With reference to FIG. 102B illustrating the anchor 10200 in a closed condition, the webbing (not shown) is pierced by the first protrusion 10214 and the second protrusion 10216. The first protrusion 10214 engages with the first receptacle 10218. In a similar manner the second protrusion 10216 engages with the second receptacle 10220.

With reference to FIG. 103 illustrating a bottom perspective view of the anchor 10200, the base 10210 of the anchor 10200 may be configured with a skirt 10230 for attaching the anchor 10200 to an object, for example by stitching through the object and the skirt 10230 to fixedly attach the anchor 10200 to the object. As illustrated, the second receptacle 10220 may be formed through the entire body of the base 10210. The first receptacle 10218 may be similar formed. This may, for example, enable injection molding requirements to be met or provide a chute for any broken material from the webbing to clear through the hole. In a similar regard, the thruhole configuration of the receptacles 10218, 10220 may clear dirt and debris from the area to enable full actuation.

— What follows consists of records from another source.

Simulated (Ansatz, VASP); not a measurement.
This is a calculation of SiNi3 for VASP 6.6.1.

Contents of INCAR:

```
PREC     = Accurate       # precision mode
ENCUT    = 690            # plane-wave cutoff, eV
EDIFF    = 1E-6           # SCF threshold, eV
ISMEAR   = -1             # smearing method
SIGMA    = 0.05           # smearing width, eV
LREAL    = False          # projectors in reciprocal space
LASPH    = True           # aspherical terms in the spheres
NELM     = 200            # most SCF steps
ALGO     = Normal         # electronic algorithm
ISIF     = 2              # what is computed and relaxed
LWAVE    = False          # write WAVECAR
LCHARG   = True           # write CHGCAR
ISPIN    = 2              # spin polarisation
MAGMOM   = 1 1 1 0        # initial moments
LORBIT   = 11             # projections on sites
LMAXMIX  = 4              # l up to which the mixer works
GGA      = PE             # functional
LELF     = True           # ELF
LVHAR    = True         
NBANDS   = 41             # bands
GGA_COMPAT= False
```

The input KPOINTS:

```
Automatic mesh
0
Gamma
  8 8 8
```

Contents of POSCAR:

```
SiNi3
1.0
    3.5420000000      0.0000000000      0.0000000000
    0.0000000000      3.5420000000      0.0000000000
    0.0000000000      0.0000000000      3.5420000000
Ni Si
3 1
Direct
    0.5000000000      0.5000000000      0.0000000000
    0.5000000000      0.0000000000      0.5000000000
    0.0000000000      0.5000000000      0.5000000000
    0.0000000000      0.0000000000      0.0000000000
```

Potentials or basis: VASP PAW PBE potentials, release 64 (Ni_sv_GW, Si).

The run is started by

With reference to FIG. 104 illustrating a front view of the anchor 10200, the anchor 10200 may be provided with the first protrusion 10214 configured with a first spike 10234. In a similar regard, the second protrusion 10216 may be configured with a second spike 10236. The first and second spikes 10234, 10236 further aid the ability to pierce through the webbing when moving from the open condition (FIG. 102A) to the closed condition (102B).

With reference to FIG. 105 illustrating a side view of the anchor 10200, the cam 10212 rotates relative to the base 10210.

With reference to FIG. 106A taken across plane 106A/B (FIG. 103), the anchor 10200 may include a first protrusion 10214 configured to the geometry of the first receptacle 10218 to pass through the webbing and into the first receptacle 10218.

With reference to FIG. 106B, the anchor 10200 is illustrated in the closed condition across a sectional plane illustrated by plane 106A/B in FIG. 103.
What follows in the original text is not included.